Monrovia College has always been one of the toughest secondary schools in Africa to attend. We did almost 13 subjects, while other schools were doing about 8 subjects. MC designed its curriculum to instill academic excellence and discipline in us and demanded it in return. The school molded our moral characters to be decent citizens and this is reflected in its products all around the world. In our societies today where corruption, bad governance, cheer-leading for the wrong reasons, and opportunism have become a lucrative career for some we can stand strong to say “No” … we want good governance, a good educational system, good healthcare, equal justice, and social-economic justice for all (not a few). How else can our education be used for the betterment of humanity if we ignore these vices that destroy societies? We cannot!

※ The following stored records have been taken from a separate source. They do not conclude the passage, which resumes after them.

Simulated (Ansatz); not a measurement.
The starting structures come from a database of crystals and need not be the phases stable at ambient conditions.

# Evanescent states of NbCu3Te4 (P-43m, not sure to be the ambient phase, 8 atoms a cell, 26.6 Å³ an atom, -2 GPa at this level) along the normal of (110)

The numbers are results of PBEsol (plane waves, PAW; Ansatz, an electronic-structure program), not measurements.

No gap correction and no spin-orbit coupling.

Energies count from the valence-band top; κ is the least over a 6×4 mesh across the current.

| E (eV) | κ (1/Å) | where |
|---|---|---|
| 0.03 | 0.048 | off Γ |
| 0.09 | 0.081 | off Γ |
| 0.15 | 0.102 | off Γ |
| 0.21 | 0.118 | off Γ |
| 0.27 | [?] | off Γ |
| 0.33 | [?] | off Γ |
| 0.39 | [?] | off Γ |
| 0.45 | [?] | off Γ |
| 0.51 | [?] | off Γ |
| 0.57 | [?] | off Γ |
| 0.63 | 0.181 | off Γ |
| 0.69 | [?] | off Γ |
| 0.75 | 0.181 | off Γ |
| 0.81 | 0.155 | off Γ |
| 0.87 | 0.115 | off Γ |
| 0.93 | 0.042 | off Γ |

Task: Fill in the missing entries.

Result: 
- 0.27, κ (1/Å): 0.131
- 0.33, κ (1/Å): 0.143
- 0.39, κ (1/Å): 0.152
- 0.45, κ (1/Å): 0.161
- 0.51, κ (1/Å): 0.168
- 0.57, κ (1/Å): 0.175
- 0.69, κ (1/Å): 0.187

Monrovia College has existed for 100 years now. The last forty (40) of those one-hundred years have seen our nation/country going through different phases of governance and historic changes: from the overthrow of the oligarchic civilian rule to military rule; then a 14-year long civil war; then back to civilian rule with a multiparty democratic system that is now being threatened. I take particular note of the 14-year civil war which set us back educationally and destroyed our infrastructure. That is why today MC is not in its original building on Campus Johnson Road. Why? Because during this turbulent time, MC gave birth to a full university –The African Methodist Episcopal University and had to “surrender” it’s building to the AMEU, thus taking us to a different location. Academic instructions have been carried out from this small location ever since, while students have to be chaperoned to various locations (and even back to MC’s old building) for other academic learning activities – as if the MC students came to take back their building. Well, we said Education for the Betterment of Mankind; hence, we will not take it back.

To the Board, Faculty, and Staff (and of course the students), please know that my fellow Alumni and I do applaud the herculean efforts you are making in keeping the school academically strong and competitive; keeping up that old MC Spirit of the Monkeys Kingdom and the Monkeys Paradise. Together with our founders, we have built a strong legacy throughout the last 100 years.

As we move into the future, we cherish and stand on those gains, but cannot ignore the challenges that lie before us; neither should we fail to see the prospects that the future holds. We must welcome and tightly embrace the future with optimism; we must set ourselves goals that will continue to make MC one of the top secondary schools in Africa and the world; we should not limit ourselves to Liberia. We should dream big as we have always done. If we go to sleep tonight and dream about “pen-pen” and “Ke-Ke,” that will be a bad dream; I challenge us to go back to sleep and dream about Mercedes, BMW, and Tesla; we should dream about going to the moon; we should dream about going to space, and not just dreaming about flying in an airplane! When you trained me, I did dream big; and, that is why I am where I am today and for which I am very appreciative.

Every one of us here tonight knows that we broke ground a few days ago for the construction of a new building for the great Monrovia College. We will carry out this project at our own pace, not competing with anyone, but ourselves and our past progress. We will make our financial contributions and mobilize the requisite funding to ensure the completion of the building. We will mobilize materials and equipment to furnish the building in a modern form. We need to have a science and technology laboratory that will be one of the best so that we produce young scientists and innovators in engineering, agriculture, electronics, and other technologies. Remember we are an Industrial Training School. This will be a collective effort and discussions have already begun amongst ourselves with the faculty and school authorities.

Towards the fundraising tonight, my family and I will make a contribution of $1000.00 to be deposited in the appropriate account; I will then work with the Alumni Association to explore every possibility of gathering laboratory equipment for the science lab over the next several years leading to the completion of the building for the science lab. Also, the Nyan Scholarship Program (NSP) through the Alumni Association will make a scholarship available for the next two academic years – to be awarded to the Student Council President. Why? Because I was the democratically elected student council president when I was expelled from high school for advocating student rights and democracy against the military degree, before coming to MC.

My dear MC Family, 100 years of existence is a huge accomplishment. Let us gallantly march into the future with dignity, pride, and optimism that we can make it better – living up to our motto: “Education for the Betterment of Mankind and Humanity.”
As we always say: “Loyal We Shall Ever Be!”